You don’t have to spend a long time in the cybersecurity and information technology world before someone brings up NIST compliance.
Since the agency’s inception in 1901 — yes, it’s that old — the National Institute of Standards and Technology has been trusted as the guardian of all proper measurements and standards, including cybersecurity standards meant to increase data security.
NIST, which these days is part of the U.S. Department of Commerce, continues to conduct studies and develop protocols applicable to many different industries. That includes the NIST Cybersecurity Framework (CSF) which was released in 2014.
Today let’s take a look at the Cybersecurity Framework, and whether NIST compliance is mandatory — or simply just a good idea if you work in the information technology business.
NIST compliance is mandatory for federal agencies and their contractors
It’s perhaps not surprising that NIST compliance is mandatory for all federal agencies, and has been so since 2017.
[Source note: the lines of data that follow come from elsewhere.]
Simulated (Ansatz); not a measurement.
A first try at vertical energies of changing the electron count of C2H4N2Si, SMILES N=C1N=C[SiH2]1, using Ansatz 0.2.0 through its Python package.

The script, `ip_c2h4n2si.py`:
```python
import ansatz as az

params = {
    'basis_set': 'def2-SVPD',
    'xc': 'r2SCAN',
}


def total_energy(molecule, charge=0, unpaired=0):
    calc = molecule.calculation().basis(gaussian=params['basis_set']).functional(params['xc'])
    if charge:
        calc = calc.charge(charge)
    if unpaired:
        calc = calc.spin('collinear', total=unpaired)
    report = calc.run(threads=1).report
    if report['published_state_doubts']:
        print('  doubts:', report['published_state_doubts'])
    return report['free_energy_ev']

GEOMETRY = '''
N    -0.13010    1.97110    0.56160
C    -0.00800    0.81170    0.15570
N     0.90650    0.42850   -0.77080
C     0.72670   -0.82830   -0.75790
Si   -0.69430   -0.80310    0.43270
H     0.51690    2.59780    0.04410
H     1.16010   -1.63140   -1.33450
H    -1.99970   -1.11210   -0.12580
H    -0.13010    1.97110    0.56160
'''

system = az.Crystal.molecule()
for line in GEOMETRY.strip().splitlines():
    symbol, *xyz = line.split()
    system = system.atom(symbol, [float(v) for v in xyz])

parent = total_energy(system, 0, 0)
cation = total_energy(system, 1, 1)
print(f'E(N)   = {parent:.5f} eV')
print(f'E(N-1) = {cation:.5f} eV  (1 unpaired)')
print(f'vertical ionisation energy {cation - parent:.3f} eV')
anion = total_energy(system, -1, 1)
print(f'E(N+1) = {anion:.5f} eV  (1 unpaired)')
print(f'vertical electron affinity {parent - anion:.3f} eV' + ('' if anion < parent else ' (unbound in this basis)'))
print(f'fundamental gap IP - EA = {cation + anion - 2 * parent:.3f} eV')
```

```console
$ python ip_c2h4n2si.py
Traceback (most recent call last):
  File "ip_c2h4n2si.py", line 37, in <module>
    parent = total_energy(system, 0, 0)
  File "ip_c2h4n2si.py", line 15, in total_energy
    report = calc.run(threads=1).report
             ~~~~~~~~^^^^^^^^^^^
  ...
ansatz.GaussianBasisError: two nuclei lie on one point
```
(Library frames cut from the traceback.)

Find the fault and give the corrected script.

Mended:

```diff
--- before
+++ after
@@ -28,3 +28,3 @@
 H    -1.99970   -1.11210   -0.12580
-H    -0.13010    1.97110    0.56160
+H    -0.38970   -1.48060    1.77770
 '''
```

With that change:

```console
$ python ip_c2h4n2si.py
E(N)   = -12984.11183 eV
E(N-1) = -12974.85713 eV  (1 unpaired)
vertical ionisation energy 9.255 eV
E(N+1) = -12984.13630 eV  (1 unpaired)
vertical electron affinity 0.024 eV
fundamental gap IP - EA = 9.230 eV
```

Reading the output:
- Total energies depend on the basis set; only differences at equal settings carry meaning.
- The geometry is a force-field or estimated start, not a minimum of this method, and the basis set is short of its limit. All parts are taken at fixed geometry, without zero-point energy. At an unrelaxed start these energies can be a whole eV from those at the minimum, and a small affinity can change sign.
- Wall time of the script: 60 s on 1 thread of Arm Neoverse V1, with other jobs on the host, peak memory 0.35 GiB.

Government contractors that fall anywhere within the supply chain for a federal agency must also be in compliance with NIST standards. Exactly which standards will depend on what goods and services the company provides, and which government agency it’s contracting with.
Typically, all contractors must comply with the NIST Cybersecurity Framework (CSF). Most also usually need to comply with other NIST “special publications” such as its NIST 800-53 standard for privacy and data security controls. Defense contractors specifically need to comply with CMMC, the cybersecurity maturity model certification, based on NIST 800-171.
Private sector compliance with NIST and the NIST Cybersecurity Framework
For private sector businesses that don’t bid on government contracts, compliance with NIST standards is voluntary. Even so, embracing NIST standards comes with numerous benefits that make the idea well worth considering.
For example, the NIST cybersecurity framework’s flexible design can be quite useful when a company is trying to map its way to better protection of its critical infrastructure, implement proper security controls, and reduce the risk of cyber attacks.
By following NIST guidelines, you don’t have to start from zero developing your own cybersecurity framework. Adopting NIST demonstrates that your business is committed to data protection and developing solid security policies.
If you answer yes to one or more of the following questions, NIST compliance would be a good next step for your business:
- Do you handle data protected by HIPAA?
- Do you routinely manage controlled, unclassified information?
- Do you have many third-party vendors and contractors?
- Will you ever compete for a contract with the U.S. government some day in the future?
- Do you hope to enter the national security business, either as a service provider or a small business contractor?
- Do you perform any work that must be compliant with the Federal Information Security Management Act (FISMA)?
NIST compliance requirements often end up being industry requirements, especially when protecting against data breaches and other cybersecurity risks.